Monday, February 09, 2015

Desert Island Discs

This post has been sitting on the mental back burner for ages, and it's been impossible to make up my mind on the final lineup. To be honest, I still can't, so here is this weeks top 8. It'll probably change by next week, but for the moment...
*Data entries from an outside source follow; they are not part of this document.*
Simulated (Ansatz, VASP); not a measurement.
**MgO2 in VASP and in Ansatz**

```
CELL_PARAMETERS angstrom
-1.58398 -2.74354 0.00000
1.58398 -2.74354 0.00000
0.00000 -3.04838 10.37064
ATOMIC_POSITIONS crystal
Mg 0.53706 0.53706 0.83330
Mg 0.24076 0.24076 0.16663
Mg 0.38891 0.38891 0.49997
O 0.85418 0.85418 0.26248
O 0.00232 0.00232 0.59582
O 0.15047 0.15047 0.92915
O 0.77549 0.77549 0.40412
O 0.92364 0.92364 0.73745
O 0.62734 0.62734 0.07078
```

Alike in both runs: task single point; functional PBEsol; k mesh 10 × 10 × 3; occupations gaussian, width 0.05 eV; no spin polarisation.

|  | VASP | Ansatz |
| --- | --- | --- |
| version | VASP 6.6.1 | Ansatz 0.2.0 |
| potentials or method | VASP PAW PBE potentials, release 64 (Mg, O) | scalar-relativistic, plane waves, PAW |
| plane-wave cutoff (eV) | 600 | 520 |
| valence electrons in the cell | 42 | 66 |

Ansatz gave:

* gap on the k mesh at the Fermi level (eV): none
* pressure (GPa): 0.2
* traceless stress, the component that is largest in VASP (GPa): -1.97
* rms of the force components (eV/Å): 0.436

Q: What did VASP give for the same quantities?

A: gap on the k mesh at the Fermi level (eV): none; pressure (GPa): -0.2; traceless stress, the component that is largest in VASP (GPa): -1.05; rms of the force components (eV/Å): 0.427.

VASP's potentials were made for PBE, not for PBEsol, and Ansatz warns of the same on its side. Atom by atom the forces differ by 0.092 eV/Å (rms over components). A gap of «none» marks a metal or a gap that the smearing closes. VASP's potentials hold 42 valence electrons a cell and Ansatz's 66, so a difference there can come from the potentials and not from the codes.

Shriekback - Hand on My Heart
My brother 'built' a radio as a teenager, a real mongrel of a thing but it worked, and picked up Radio Luxembourg, Radio Hallam and the late night John Peel show, which I listened to when I was supposed to be sleeping. Peel was where I first heard Shriekbacks 'Lined Up', and when 'Hand on My Heart' just sneaked into the charts and was played in the top 40 rundown, I was straight out to Roulette Records in Sheffield to buy the LP, Jam Science. I ended up with a collection of just about everything Shriekback had ever released, including some (so I thought) extremely cool 12" singles. It felt even cooler that hardly anyone else had ever heard of them.


New Order - Crystal
Looking back, it was an awful gig, Sheffield Uni students union, New Order didn't even come on stage until about 10, by which time the hall was filled with drunken Mancunians. The band weren't in a great mood, but Peter Hook never is. But it wasn't enough to put me off. It's hard to pick a top tune, but this will do.


Newsboys - Breakfast
I'm not a Greenbelt groupie but hearing the Newsboys live there was a major highlight (along with Andy Hawthorne getting everyone doing 'Jumping in the House of God'). 'Christian' music has, by and large, been flaccid and uninspiring, you can't say that about this lot. The lyrics are great too "That day he bought those pine pyjamas/his cheque was good with God"


The Choir - Fine Fun Time
Another Greenbelt revelation, my first ever CD purchase (remember cassettes anyone?) and probably my favourite band. Consistently brilliant over 25 years, atmospheric, mysterious, and if I can't think what else to put on in the car, it's this lot. If you want a flavour, try Circle Slide, probably their best album (20 years old this month). Again, hard to pick a favourite, but this one always puts a spring in my step. Not an official video, just a random set of home movies, but it gets the spirit of the thing:


U2 - Gone
Like most people who converted to U2, I did so round about the Joshua Tree. They probably peaked with the next one, Achtung Baby, and every CD since has been a real mixed bag - but each with 2 or 3 classic tracks. My longlist of U2 songs for the desert island reaches about 20 (Zooropa, Acrobat, Magnificent, Every Breaking Wave, Invisible, Zoo Station, Red Hill Mining Town...), but Gone, from the Pop CD, clinches it. Couldn't find an official video, so here's a live version.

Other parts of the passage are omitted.